David J.C. MacKay has a draft book out online, http://www.inference.phy.cam.ac.uk/mackay/ , which is worth a browse. He is due to give a talk here in a bit, which should prove interesting.
The book is an attempt to look at renewable energy from a broad-brush numbers point of view (in which I suspect it does a rather better jobs than “Heat” by Monbiot). But the bit I want to look at is the “offsetting” section, p143 onwards, the Story of Joan and Thambo. Joan flies in a plane, and offsets her emissions by helping Thambo keep warm by not burning his pile of coal. This seems fair enough: she emits X CO2 but her offset money allows Thambo to not emit X. The example assumes that all is above board, as it might not be in the real world. Yet for some reason MacKay seems to view this with suspicion, because the Joan+Thambo combination is not emitting *less* CO2. But this is silly… the purpose of the offset it only to remove what you emit (though you could buy 2* offsets; or just buy the offsets without travel).

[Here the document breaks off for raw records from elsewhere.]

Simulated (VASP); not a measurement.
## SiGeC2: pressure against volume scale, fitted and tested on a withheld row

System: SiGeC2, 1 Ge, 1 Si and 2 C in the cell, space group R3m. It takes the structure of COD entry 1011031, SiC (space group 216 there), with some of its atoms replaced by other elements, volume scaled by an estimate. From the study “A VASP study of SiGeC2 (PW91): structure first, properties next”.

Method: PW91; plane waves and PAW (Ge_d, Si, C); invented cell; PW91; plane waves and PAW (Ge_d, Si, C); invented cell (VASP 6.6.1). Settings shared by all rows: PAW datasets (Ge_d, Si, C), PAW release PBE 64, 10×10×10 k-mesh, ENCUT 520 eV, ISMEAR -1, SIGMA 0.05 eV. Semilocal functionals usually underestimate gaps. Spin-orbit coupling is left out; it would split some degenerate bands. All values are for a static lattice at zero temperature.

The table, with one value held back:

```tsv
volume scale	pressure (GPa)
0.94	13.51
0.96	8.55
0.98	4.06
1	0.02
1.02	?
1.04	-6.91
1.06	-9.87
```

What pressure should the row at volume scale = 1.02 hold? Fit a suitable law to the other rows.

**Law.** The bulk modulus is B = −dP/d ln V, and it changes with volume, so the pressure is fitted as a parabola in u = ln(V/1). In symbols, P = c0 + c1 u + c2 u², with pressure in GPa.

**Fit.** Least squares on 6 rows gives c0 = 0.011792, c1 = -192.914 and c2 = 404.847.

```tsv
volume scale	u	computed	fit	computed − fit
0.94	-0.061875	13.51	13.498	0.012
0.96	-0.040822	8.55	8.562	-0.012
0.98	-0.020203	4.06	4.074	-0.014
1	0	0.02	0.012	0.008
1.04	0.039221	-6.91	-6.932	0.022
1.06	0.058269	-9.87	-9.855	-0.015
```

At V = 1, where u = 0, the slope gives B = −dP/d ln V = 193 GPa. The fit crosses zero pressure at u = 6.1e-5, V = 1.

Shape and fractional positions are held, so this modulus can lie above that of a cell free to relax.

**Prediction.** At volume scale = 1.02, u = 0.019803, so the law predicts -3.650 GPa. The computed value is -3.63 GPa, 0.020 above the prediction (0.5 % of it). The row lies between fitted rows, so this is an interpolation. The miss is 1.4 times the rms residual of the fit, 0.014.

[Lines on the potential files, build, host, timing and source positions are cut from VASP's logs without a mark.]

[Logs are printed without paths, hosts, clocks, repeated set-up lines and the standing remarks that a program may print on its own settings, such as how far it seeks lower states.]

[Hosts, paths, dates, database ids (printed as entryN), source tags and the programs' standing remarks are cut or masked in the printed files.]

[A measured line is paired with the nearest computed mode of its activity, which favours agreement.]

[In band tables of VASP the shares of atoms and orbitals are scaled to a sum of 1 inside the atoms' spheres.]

What he doesn’t really address is what happens when we run out of such easy methods to offset CO2, which I suspect is a much bigger problem.
Incidentally, p148 has a nice graph of what happens versus the costs of a carbon tax. According to his estimates, sequestration of CO2 from thin air occurs at $130 (per tonne) and impact on US car-driving only occurs at $400. Carbon offsetting, though is available from $7.50.